Eye for an Eye


As embarrassing as it is to admit, during the first semester of school I fell out of my lofted bed and gave myself a black eye.

Face hit floor resulting in the raw rug burn on my cheek and a swollen eyebrow.  Over the next few days the popped vessels caused blood to pool in my eye socket, producing a generous burgundy eye shadow around my entire eye, encircled in an even larger yellow bruise.  I was so stunning for those two weeks; I made people uncomfortable just to look at me.

Clearly I had to document how I looked.

I took out my camera and started shooting.  After several unsuccessful attempts (pictures of my forearm, forehead, and basically every other part of my face), I finally started getting the pictures I was trying to frame.  I could flip the camera around after a shot and return to the side of the camera where I feel more comfortable, but this time looking at the digital screen was unsettling.  To take a picture I would face the lens of the camera, staring down nothing but a black vortex and then a snap of the camera would capture my stare.  After a split second, the image was returned to me to see.  It was as if I was able to stare straight through the camera, I had looked through the lens and now my eye was coming through on the other side.

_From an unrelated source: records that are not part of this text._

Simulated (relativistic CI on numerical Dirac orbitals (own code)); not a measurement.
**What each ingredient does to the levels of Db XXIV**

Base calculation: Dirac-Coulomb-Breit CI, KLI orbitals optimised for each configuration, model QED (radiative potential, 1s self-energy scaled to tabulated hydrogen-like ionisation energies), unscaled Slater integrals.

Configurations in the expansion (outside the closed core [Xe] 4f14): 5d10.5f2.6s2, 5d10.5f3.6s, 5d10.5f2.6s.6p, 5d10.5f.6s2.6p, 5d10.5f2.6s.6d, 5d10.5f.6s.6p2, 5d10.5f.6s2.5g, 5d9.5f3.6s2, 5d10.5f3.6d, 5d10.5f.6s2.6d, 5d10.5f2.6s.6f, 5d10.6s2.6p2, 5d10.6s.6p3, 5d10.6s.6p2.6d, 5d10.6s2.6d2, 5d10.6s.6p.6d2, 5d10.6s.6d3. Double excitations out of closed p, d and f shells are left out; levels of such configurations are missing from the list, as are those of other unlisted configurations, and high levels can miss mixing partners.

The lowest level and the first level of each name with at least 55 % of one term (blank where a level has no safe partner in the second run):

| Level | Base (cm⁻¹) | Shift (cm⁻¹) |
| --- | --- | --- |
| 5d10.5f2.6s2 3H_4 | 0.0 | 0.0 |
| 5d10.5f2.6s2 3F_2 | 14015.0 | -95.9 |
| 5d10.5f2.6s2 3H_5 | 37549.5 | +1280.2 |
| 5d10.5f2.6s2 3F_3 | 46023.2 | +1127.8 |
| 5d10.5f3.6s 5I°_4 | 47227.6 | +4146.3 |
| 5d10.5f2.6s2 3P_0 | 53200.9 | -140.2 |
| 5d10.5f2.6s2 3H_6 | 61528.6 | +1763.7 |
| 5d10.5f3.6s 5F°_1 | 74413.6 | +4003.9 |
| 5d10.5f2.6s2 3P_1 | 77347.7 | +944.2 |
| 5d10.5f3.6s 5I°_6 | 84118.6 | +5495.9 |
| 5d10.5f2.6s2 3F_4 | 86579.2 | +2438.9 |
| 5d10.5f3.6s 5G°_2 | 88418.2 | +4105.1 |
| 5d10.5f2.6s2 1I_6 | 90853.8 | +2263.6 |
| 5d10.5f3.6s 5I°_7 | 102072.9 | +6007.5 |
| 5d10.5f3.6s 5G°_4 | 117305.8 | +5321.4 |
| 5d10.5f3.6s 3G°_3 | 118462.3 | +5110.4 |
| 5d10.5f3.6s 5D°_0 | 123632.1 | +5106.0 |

In Camera Lucida, Roland Barthes reflects on the fact that “the photograph has this power…of looking [him] straight in the eye”  (Barthes 111).  It is a feature she identifies exclusively with photography because it is forbidden “by the Fiction” of movies, but also relents that it is a power photography is losing (111).  She is afraid that the frontal pose is “most often considered archaic nowadays”, but why should it be? Maybe it is just time to turn an old process on its ear.

It should not be considered archaic for a subject to stare down the barrel of a lens.  When the picture is returned, the subject can see what it is like to be stared at by his or herself; it’s something that they might not always get a chance to see.  My photographs allowed me to look my self in my big black eye.